It's a question that Cornell University professor Kaushik Basu, one of the world's leading economists, answers in his latest book, "The Republic of Beliefs: A New Approach to Law and Economics." He offers a new methodology for doing law and economics, rooted in game theory, that provides a deeper understanding of why the law works and how to craft more effective laws for a fairer society.

Basu, former chief economist of the World Bank and current president of the International Economic Association, says that a law doesn't change the underlying game of life that society is locked in: "In truth, the most important ingredients of a republic, including its power and might, reside in nothing more than the beliefs and expectations of ordinary people going about their daily lives and quotidian chores. It is in this sense that we are all citizens of the republic of belief."

This idea forms the basis of his new theory of law and economics, which he calls the focal point approach. The law is like a focal point, he says, a little sign post that helps us coordinate our behavior.

He draws on modern game theory to give the approach a concrete shape. For example, in many countries, the person who gives a bribe and the person who takes it are punished equally. Although that may sound like a noble law, the law gives the bribe-taker and the bribe-giver a common interest: the desire to hide the bribe. But if the punishment is asymmetrical - that is, if only the bribe-taker is fined - then the two parties have no reason to collude.

This approach has reduced prostitution in Scandinavia, where the sex buyer is fined and the sex worker is not. And it has reduced an ancient form of suicide in India, where witnesses to "sati" - a practice in which a widow commits suicide soon after her husband's death - are not punished but a widow who attempts it is, because to treat witnessing sati as a crime would ensure no witnesses in court.

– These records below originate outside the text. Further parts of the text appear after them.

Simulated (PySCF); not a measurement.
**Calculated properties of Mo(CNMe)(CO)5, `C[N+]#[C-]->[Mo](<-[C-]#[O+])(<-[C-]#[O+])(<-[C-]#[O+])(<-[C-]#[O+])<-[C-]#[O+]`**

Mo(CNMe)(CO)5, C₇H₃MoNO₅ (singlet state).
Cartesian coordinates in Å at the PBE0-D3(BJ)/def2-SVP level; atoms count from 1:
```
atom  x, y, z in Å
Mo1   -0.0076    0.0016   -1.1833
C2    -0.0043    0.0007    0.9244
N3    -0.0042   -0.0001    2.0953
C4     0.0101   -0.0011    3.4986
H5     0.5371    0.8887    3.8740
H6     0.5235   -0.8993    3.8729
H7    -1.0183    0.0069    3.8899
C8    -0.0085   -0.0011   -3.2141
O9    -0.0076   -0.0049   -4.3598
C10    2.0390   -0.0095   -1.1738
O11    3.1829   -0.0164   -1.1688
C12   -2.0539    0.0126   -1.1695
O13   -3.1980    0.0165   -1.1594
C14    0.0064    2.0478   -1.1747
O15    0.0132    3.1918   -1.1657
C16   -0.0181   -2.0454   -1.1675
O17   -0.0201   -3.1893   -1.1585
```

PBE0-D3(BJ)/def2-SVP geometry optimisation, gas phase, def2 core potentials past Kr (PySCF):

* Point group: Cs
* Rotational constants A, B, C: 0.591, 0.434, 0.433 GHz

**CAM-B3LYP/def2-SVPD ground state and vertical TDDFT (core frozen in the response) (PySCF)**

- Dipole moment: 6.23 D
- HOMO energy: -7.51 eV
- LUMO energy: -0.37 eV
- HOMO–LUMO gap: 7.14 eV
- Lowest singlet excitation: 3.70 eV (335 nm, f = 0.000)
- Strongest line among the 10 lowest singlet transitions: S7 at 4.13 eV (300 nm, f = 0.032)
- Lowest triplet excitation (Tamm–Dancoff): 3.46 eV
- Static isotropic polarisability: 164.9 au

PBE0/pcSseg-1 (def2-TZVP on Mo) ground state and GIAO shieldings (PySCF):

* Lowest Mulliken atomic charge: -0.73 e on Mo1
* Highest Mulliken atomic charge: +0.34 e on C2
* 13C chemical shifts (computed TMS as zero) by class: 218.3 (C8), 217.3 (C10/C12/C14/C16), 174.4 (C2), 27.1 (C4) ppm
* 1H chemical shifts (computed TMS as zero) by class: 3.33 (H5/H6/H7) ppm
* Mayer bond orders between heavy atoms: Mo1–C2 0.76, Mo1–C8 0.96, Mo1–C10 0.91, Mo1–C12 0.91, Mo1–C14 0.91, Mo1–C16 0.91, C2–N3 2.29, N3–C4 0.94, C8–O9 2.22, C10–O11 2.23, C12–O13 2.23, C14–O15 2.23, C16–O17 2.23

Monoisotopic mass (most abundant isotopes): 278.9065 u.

"These are small, subtle changes that you can make in the law to treat the enforcer of the law as a human being with human follies," Basu said. "With this recognized, you can change laws to be more effective than a well-meaning law that is built on a false precept of human infallibility."

The book offers an analytical structure, a kind of grammar, with which to analyze laws and understand why they get poorly implemented, Basu said.

"At one level the book is a closure of a certain kind of law and economics," Basu said. "But it also opens a new window for more research and more avenues for taking these ideas farther forward ... for the sake of laws and strategies of implementation that are more effective."